Db-sync maps on-chain data for the Cardano blockchain to PostgreSQL.
For extended use cases, instead of querying the database directly we would like to use a computer cluster to run such queries in parallel at MaxSpeed™.
We already provided an export to BigQuery on Google's cloud. But this comes with a cost.
Instead, this project let's you export Db-sync's tables to Parquet files which can be queried locally on your machine or in your local network using many computers.
We use duckdb to output Parquet files which can be queried using duckdb or Spark SQL.
get a db-sync snapshot from: https://update-cardano-mainnet.iohk.io/cardano-db-sync/index.html
install it in a PostgreSQL db
create a database with name e.g. "cardanomainnet13" and a user with the same name.
also add the views from ext/data-analytics-bigquery.git/schema/views to schema analytics.

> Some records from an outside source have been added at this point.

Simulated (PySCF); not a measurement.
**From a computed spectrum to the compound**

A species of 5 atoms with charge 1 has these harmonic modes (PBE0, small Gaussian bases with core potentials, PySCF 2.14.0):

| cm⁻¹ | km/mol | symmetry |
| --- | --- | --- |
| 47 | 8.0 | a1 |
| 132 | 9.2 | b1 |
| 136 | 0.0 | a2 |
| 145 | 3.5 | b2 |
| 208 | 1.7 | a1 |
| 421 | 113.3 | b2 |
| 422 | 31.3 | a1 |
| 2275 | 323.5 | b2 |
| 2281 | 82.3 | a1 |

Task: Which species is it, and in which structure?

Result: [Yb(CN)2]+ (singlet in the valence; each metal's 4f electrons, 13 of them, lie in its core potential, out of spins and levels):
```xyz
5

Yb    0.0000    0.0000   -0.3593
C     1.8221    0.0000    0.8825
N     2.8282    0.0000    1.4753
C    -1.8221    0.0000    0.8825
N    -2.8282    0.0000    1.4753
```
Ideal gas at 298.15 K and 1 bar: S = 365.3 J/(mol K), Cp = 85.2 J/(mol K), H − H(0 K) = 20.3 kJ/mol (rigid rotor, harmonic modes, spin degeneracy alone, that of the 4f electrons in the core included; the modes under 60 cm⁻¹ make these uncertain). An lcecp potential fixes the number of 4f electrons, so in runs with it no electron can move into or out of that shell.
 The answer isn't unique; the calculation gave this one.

first, change the target users in the SQL files in that directory:
for F in *.sql; sed -i -e 's/db_sync_master/cardanomainnet13/g;s/db_sync_reader/cardanomainnet13/g'; done
then run the continuous export to Parquet files (create a .pgpass file or set the password in an env. var. PGPASSWORD)
export PGHOST=host
export PGPORT=5432
export PGDATABASE=cardanomainnet13
export PGUSER=cardanomainnet13
export PGPASSFILE=.pgpass
the target path:
PARQUET_PATH=/usr/local/spark/data
TBL=block # for example
DBFILE=${TBL}.ddb
INCREMENT=20
./duckdb ${DBFILE} < schema/${TBL}.sql
for E in `seq 0 ${INCREMENT} 500`; do
echo "exporting ${TBL} from ${E} to $((E+${INCREMENT})) as CSV"
psql -c "\\copy ( SELECT * FROM analytics.vw_bq_${TBL} WHERE epoch_no >= ${E} AND epoch_no < ${E} + ${INCREMENT} ) to '${TBL}_${E}.csv' csv;"
./duckdb -c "COPY ${TBL} FROM '${TBL}_${E}.csv';" ${DBFILE}
done
./duckdb -c "COPY ${TBL} TO '${PARQUET_PATH}/cardano_mainchain/${TBL}.parquet' (FORMAT PARQUET, COMPRESSION SNAPPY);" ${DBFILE}
this table is very large and thus we will split it into pieces. first, generate the CSV files with the above loop. then, load groups of CSV files into Parquet files.
TBL=tx_in_out
DBFILE=${TBL}.ddb
INCREMENT=20
for E in `seq 0 ${INCREMENT} 500`; do
if [ -e $DBFILE ]; then rm -v $DBFILE; fi
./duckdb ${DBFILE} < schema/${TBL}.sql
for F in `seq $E 1 $((E+INCREMENT-1))`; do
if [ -e ${TBL}_${F}.csv ]; then
./duckdb -c "COPY ${TBL} FROM '${TBL}_${F}.csv';" ${DBFILE}
fi
done
./duckdb -c "COPY ${TBL} TO '${PARQUET_PATH}/cardano_mainchain/${TBL}/${TBL}_${E}.parquet' (FORMAT PARQUET, COMPRESSION SNAPPY);" ${DBFILE}
done
querying those files:
`duckdb -c "SELECT epoch_no, COUNT(*) FROM read_parquet('${PARQUET_PATH}/cardano_mainchain/tx_in_out/tx_in_out*.parquet') GROUP BY epoch_no ORDER BY epoch_no;"`